STEPHEN LEWIS is delighted by a new guide to York's green places.

YORK is a green city. Not because we are more environmentally friendly than people elsewhere (although it would be nice to think we do our bit). But because the city itself is green.

Over the centuries, York's growing built-up areas have surrounded and enveloped ancient strays and commons, woods and riverside meadows. Some of these have gradually been tamed, to form public parks and gardens. Others, however, have remained virtually unchanged down the years remnants of old countryside woven into the built-up fabric of the city.
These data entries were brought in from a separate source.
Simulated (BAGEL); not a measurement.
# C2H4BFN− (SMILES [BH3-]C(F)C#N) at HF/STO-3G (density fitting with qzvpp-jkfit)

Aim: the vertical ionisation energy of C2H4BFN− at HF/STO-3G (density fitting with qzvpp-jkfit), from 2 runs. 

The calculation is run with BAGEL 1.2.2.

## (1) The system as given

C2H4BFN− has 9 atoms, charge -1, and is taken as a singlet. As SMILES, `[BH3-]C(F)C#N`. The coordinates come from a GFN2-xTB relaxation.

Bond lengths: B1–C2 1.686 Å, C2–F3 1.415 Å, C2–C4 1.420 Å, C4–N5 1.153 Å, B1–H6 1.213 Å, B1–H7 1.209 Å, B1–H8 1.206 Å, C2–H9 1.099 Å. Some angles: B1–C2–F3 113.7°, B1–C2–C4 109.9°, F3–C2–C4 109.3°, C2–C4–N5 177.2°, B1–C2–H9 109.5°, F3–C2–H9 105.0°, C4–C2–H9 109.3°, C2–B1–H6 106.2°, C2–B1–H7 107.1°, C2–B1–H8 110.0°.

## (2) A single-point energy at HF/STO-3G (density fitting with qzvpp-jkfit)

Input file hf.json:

We all have our favourite public park or local stray: Rowntree Park, say, or Micklegate Stray or Fulford Ings.

But hidden in the heart of the city there are also a host of less well-known green places, tiny little oases of nature in the heart of a bustling modern city.

Many link to form green corridors along the city's two main rivers, or running beside old footpaths or half forgotten lanes.

Others are individual little gems unknown to all but those who live nearby.

Now Sessions of York has teamed up with the York Natural Environment Trust and City of York Council to produce a wonderful new guide to more than 40 of the city's green spaces.

They range from popular favourites such as St Nicholas Fields and Monk Stray to riverside promenades, Edwardian parks, ancient meadows, woods and wetlands.

We all know about Hob Moor. But how many of you have heard of Bachelor Hill a little, grassy hill off Askham Lane topped with a copse of pine trees that offers unparalleled views across the city? Or Heworth Holme six acres of wet grassland running alongside Tang Hall Beck with a small wood on the higher ground?

Mick Phythian, chairman of the York Natural Environment Trust and one of the contributors to the book, says the aim was to open up many of these lesser-known green spaces so people would know about and use them.

"People just don't know that these sites exist and that there are so many of them," he said. "They are wonderful places, and they have all got their own different qualities. We want to get people out and enjoying them."

The book was the idea of Bill Sessions, of Sessions of York, Mick said. "Although he lived quite close to Clifton Backies, he never knew how to get there."

The new book, complete with detailed, lovingly hand-drawn maps by Judith Ward and some wonderful photographs, many by Lisa Pickering of www.yorkstories.com, gives you all the information you need to explore these secret places.

Between them, they add up to one of the most beautiful features of an already beautiful city, says Dave Meigh, City of York Council's head of parks and open spaces and another contributor to the book.

"There are the strays and the river banks, but also lots of green nooks and crannies," he says. "You can get lost' in them, get right away from the stresses and strains of modern life even though you're right in the middle of the city."

So, who needs that foreign holiday? There are more than 40 wild places right here in York for you to spend the summer exploring. Enjoy.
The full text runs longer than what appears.